Forecasters at the UBS Media Week conference put forth their most optimistic readings yet for 2004, even though ad spending won't reach that of 2000. With U.S. corporations showing strong profit growth, the corporate sector is poised to expand its capital investment, including in marketing and advertising, the experts said.
Sustainable economic expansion
"It looks like a very sustainable economic expansion is finally in place ... so the overall expectations, the general trends we see in media are pretty good for 2004," said Robert Coen, director of forecasting for Interpublic Group of Cos.' Universal McCann.

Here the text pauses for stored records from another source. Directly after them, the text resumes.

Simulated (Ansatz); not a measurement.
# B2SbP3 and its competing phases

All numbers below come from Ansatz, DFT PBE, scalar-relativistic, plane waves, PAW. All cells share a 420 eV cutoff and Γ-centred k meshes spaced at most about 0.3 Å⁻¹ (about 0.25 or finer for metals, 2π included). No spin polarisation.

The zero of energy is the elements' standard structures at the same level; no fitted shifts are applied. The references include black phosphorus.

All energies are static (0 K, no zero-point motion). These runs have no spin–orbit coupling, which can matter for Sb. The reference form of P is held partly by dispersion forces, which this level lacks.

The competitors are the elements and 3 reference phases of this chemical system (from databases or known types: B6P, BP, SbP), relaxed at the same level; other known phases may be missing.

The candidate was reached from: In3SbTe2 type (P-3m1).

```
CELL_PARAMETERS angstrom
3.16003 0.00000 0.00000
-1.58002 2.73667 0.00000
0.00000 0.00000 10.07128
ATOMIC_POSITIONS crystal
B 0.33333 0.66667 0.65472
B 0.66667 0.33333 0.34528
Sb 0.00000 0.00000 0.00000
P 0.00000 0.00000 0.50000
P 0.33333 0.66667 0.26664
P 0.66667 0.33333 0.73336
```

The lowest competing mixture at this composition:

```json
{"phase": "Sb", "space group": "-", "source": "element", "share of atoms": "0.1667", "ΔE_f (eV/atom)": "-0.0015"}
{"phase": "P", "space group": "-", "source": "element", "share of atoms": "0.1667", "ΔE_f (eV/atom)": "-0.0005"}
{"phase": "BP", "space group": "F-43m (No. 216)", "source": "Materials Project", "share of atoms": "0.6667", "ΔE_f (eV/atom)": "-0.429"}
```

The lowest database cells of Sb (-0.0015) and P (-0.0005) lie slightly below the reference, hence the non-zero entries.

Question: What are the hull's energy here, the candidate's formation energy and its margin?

Mr. Coen predicted U.S. spending in 2004 will grow to $266.4 billion, or 6.9% above this year's spending. Spending in the top four TV networks -- ABC, CBS, Fox, NBC -- is expected to grow 12%, thanks to next year's Summer Olympic Games in Athens and political campaign advertising running up to the U.S. presidential election. Cable TV will continue to grow its share of spending, rising 12%, and magazines will rise 5% as the print media continue to recover, albeit more slowly than electronic media.
The elections and the Olympics will each add approximately $1 billion to the world's total ad spending growth in 2004, and the European soccer championships will add another $500 million, said John Perriss, CEO of Publicis Groupe's Zenith Optimedia. But he warned that with nearly 17% of next year's growth tied into one-time events, the absence of those events could create a "void" in 2005 and drag down totals for that year.
A real factor in spending next year will be corporate profitability, Mr. Perriss said. As consumer spending -- fueled lately by credit debt -- loses steam, corporations are increasingly picking up the slack, he said. He noted spending by the top 10 advertisers is largely up in double-digit percentages, even as product categories remain mixed.
"I don't think it's categories we should be following, it's companies," Mr. Perriss said.
Global ad spending
Zenith forecast global ad spending will grow 4.7%, or 3.6% after adjusting for inflation. North America will show 3.9% growth after inflation, and Europe will finally show positive numbers after inflation, up 2.2%, and the Asia Pacific region will grow 4.6% after inflation, in spite of continued sluggishness in Japan.
Even though Europe doesn't show signs of returning to the level of spending in 2000, the positive numbers are encouraging, given the region will account for 25% of the world's ad spending, Mr. Perriss said.
All told, the numbers show "relative optimism" for 2004, he said.